Central Bank of Ireland to bring in pre-submission requirement for QIAIFs

Regulatory Update

05 August 2020
Central-Bank-of-Ireland-to-bring-in-pre-submission-requirement-for-QIAIFs

The Central Bank of Ireland held its second Authorisation Seminar in June with the focus on Qualifying Investor Alternative Investment Funds more commonly known as QIAIFs.

QIAIFs are approved by the Central Bank within 24 hours of filing the required documentation and since 2007, over 2,500 QIAIFs have been authorised representing almost 50% of the population of authorised funds in Ireland.

The QIAIF provides a flexible regulatory regime with a limited number of investment and borrowing restrictions.

Applications requiring pre-submission

Funds investing in property, life settlements or those funds originating loans (Lo-QIAIFs) will be among the categories requiring pre-submission. Pre-submissions will normally require a model portfolio, detailed rationale for the strategy and liquidity information to be provided.

Property Funds will need to describe the rationale for leverage limits; details of the expected number and type of shareholders; depending on redemption arrangements an assessment of liquidity of the portfolio and information on bank loans and covenants.

Life Settlement Funds will have to disclose the nature of the life settlements they are investing in (e.g. life-contingent settlements or guaranteed structure settlements; the parties involved and their experience and the acquisition process.

The Central Bank already has detailed disclosure and prudential requirements for Lo-QIAIFs with approximately 50 being authorised since 2016.

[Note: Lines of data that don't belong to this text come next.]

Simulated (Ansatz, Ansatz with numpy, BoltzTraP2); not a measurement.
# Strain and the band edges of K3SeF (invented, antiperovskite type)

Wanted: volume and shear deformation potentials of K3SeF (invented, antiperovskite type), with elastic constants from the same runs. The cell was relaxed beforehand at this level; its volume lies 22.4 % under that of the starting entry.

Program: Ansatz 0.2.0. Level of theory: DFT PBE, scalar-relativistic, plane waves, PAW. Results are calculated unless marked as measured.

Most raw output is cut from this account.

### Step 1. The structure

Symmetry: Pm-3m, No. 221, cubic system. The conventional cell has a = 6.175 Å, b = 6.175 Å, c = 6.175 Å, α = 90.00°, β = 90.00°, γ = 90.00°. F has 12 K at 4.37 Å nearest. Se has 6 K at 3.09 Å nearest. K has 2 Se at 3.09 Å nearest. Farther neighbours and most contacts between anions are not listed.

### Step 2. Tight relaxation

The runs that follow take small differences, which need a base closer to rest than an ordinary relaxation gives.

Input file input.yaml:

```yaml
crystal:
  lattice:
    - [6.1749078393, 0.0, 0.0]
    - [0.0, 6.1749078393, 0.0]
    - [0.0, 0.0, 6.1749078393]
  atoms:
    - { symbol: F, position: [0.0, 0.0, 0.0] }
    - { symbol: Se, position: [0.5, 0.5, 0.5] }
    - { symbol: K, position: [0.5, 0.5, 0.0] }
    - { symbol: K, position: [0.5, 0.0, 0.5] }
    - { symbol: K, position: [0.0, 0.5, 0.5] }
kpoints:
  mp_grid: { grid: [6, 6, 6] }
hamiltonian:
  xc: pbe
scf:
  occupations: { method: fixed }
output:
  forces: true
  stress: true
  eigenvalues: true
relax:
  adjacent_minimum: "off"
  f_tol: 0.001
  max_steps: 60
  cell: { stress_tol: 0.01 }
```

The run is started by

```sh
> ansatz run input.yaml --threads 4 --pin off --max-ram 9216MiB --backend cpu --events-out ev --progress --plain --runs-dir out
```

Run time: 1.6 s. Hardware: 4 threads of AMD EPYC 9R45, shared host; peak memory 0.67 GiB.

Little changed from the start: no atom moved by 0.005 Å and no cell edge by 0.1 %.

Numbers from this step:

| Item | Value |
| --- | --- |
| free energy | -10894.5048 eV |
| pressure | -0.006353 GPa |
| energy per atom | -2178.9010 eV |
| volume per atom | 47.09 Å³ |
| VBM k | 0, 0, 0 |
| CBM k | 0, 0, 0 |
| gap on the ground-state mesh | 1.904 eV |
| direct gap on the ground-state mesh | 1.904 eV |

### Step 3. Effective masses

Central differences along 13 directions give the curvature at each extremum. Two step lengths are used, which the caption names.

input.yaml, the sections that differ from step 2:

Any fund which has a high degree of leverage will also be required to make a pre-submission to the Central Bank. Such submission should detail how the level of leverage relates to the investment strategy and be a realistic limit

Conclusion

Notwithstanding that QIAIFs are targeted at primarily sophisticated institutional investors the Central Bank has resolved to strengthen its oversight of this area by requiring pre-submissions in certain circumstances. It is expected that Management Companies and Fund Boards will exercise sufficient scrutiny of the proposed fund, its investment strategy and “unusual” features prior to making a submission to the CBI.